DL App: Neural Network Layers

[!NOTE] This module explores the core principles of DL App: Neural Network Layers, deriving solutions from first principles and hardware constraints to build world-class, production-ready expertise.

1. Introduction: The Building Block

A Neural Network is just a chain of Linear Algebra operations interspersed with non-linear functions. The core component is the Dense Layer (or Fully Connected Layer).
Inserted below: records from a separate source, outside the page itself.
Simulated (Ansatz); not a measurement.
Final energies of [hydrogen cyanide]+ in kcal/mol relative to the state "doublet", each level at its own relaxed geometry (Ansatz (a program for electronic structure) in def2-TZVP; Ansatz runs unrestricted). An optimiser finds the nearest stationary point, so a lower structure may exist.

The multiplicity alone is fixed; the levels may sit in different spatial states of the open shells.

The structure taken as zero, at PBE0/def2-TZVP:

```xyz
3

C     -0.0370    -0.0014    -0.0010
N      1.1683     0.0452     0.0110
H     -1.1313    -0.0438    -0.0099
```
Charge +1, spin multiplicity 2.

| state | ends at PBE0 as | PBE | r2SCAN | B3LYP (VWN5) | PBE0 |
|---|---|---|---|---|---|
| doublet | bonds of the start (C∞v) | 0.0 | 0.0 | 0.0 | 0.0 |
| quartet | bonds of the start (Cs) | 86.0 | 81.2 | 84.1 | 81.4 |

Mathematically, a layer transforms an input vector x into an output vector y:

  y = σ(Wx + b)

x: Input Vector (Shape: N × 1).
W: Weight Matrix (Shape: M × N). This rotates and stretches the input space.
b: Bias Vector (Shape: M × 1). This shifts the space (translation).
σ: Activation Function (e.g., ReLU). This bends or folds the space.

The Manifold Hypothesis

Why does this work? Real-world data (like images of cats) lies on a low-dimensional “manifold” (a crumpled sheet) inside a high-dimensional space. The goal of the neural network is to uncrumple this sheet so that the classes (cats vs dogs) can be separated by a simple line.

2. The Activation Function (Non-Linear)

Without σ, a deep network would just be one big linear matrix (since W₂(W₁x) = W_newx). The activation function introduces non-linearity.

A. ReLU (Rectified Linear Unit)

ReLU(z) = max(0, z)

Effect: Folds the space along the axes. Points in the negative quadrant get squashed to zero.
Pros: Efficient, solves Vanishing Gradient.
Cons: “Dead ReLU” (if inputs are always negative, gradients die).

B. Leaky ReLU

LReLU(z) = max(0.01z, z)

Effect: Similar to ReLU, but allows a tiny “leak” for negative values.
Pros: Fixes the “Dead ReLU” problem.

C. Sigmoid / Tanh

Effect: Squashes space into a bounded range [0, 1] or [-1, 1].
Pros: Smooth, probability-like.
Cons: Vanishing Gradient. Notice in the visualizer how large inputs get squashed into a tiny region where the slope is almost zero? That kills learning.

3. Interactive Visualizer: The Neural Fold v3.0

Below, we visualize a single layer with 2 inputs and 2 neurons. We start with a grid of points (Blue).

Linear Step: Apply Wx. (Shear/Rotate).
Activation Step: Apply σ(z).

[!TIP] Try it yourself: Switch between ReLU, Leaky ReLU, and Sigmoid. Observe how ReLU folds the space like a piece of paper, while Leaky ReLU bends it slightly.

Weights (W)

Activation

          Blue Dots: Input Grid

          Green Lines: Transformed Grid

4. Code: Building a Layer in PyTorch

In PyTorch, nn.Linear handles the matrix multiplication (Wx + b).

import torch
import torch.nn as nn

# 1. Define a Dense Layer
# Input Features: 2 (x, y coordinates)
# Output Neurons: 2 (transformed coordinates)
layer = nn.Linear(in_features=2, out_features=2)

# Set weights manually to match visualizer defaults
# W = [[1.0, 0.5], [-0.5, 1.0]]
# b = [0, 0]
with torch.no_grad():
    layer.weight = nn.Parameter(torch.tensor([[1.0, 0.5], [-0.5, 1.0]]))
    layer.bias = nn.Parameter(torch.zeros(2))

# 2. Define Input Data (Batch of 3 points)
# Point 1: (1, 0)
# Point 2: (0, 1)
# Point 3: (1, 1)
x = torch.tensor([
    [1.0, 0.0],
    [0.0, 1.0],
    [1.0, 1.0]
])

# 3. Pass through Linear Layer
z = layer(x)
print("Linear Output (z):\n", z)
# Output matches Wx rotation

# 4. Apply Activation (ReLU)
activation = nn.ReLU()
y = activation(z)

print("\nActivated Output (y):\n", y)
# Negative values become 0

5. Summary

W (Weights): Linearly transforms the space (Rotate/Scale/Shear).
b (Bias): Translates the space.
Activation: Non-linearly warps the space.
ReLU: Folds space. Good for Deep Learning.
Sigmoid: Squashes space. Good for probability output, bad for deep layers (Vanishing Gradient).